Thanks to all who tried to help. I'll give you each an upvote for your trouble.
I believe the table columns are specified differently. Try these variants:
timestamp
timestamp(0) no millis
timestamptz with timezone
timestamptz(0) with timezone, no millis
With which client are you running the select statements? Formatting the output is the application's responsibility, so without knowing which application you use to display the data, it's hard to tell.
Assuming you are using psql, you can change the date format using the SET command:
http://www.postgresql.org/docs/current/static/sql-set.html
Which is essentially a way to change the configuration parameters. The ones that are responsible for formatting data are documented here:
http://www.postgresql.org/docs/current/static/runtime-config-client.html#RUNTIME-CONFIG-CLIENT-FORMAT
Daniel tells me to post my findings as an answer and accept it to close the question. Okay.
I found that the date format I was seeing that did not include a time zone was not what was coming directly from Postgres, but that there were a couple of function calls that I was missing that converted the incoming date to a java.util.Timestamp, and then from the java.util.Timestamp to a String. It was in this conversion from the Timestamp to the String that the time zone was defaulting to EST.

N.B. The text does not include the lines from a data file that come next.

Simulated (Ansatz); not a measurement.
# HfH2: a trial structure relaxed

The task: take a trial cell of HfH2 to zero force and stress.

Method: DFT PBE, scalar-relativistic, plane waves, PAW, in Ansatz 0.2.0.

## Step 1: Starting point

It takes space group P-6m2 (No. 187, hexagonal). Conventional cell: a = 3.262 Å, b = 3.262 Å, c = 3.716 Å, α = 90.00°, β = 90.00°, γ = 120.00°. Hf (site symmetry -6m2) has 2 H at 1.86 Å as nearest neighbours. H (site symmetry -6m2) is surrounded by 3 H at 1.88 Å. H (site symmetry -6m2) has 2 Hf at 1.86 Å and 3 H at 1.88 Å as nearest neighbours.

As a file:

In my own humble defense, my mistake was not as dumb as it may sound. :-0 We had the execution of the query in a subclass that read the results into a List, which we do to allow modification of the query results before output. (In this case we are adding a coule of columns that are derived from the stored columns.) Then we have a set of functions that resemble the JDBC functions to pull the data out of the List, so a calling program can easily switch from processing a query directly to processing the List. When I was wrestling with the date format problem, it just didn't register on me that I wasn't looking at "real JDBC", but at "simulated JDBC" calls.